And they've restarted the whole process, so new films are coming into the market. And they're really doing interesting things with them, dealing with new formulations. I've been experimenting with eight by ten Polaroid. I still have all my eight by ten view camera equipment, which, you know, fortunately I was just lazy enough not to like just get rid of it, you know? And, It, that is truly spectacular. I've also had the opportunity to work with 20 X 24 polaroid camera which is a really specialized camera which shoots a 20 by 24 inch polaroid.
>> Wow. >> those are stunning but it's, it's a real bear to work. You need two technicians and it's, the focusing is, is really difficult. but it's, you know, I just think it goes back to thinking about photography in a different way. Thinking about composition, thinking about exposure. and just the instant gratification. I mean, you know, people are very excited when you pull that Polaroid. There's an anticipation that doesn't happen with just looking at the back of your digital camera. >> It's natural print there.
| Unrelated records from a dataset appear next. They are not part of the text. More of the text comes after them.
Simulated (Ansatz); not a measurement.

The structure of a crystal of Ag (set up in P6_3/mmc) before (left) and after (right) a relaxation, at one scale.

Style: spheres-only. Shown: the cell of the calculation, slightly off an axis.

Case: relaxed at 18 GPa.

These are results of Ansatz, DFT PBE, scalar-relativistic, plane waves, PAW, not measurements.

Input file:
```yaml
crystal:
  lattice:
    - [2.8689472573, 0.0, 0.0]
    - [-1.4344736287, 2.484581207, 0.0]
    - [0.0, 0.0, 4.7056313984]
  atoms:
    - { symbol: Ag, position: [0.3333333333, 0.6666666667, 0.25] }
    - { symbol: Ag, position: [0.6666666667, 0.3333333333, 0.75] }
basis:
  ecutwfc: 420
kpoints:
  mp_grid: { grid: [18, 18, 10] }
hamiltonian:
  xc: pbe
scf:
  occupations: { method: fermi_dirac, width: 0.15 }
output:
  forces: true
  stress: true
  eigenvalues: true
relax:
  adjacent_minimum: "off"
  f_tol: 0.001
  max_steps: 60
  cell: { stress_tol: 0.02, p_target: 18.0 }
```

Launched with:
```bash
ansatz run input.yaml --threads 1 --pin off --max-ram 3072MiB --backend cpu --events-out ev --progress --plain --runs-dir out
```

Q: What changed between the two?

>> Yeah, and it's a finished work of art. I mean, you know, you can put that in the Museum of Modern Art if you're lucky enough to create something that deems worthy of that. >> Yeah, but. >> And that's the beauty of it I think So if I was to decide, all right, I, I want to try seeing in this way. I'm going to go get myself a Polaroid camera. What am I, well, first of all, what do I look for when I'm going Polaroid camera shopping? I head to eBay, or? >> eBay but impossible project is also buying up vintage Man1: Polaroids, restoring them, and so they're actually a really good source at this point.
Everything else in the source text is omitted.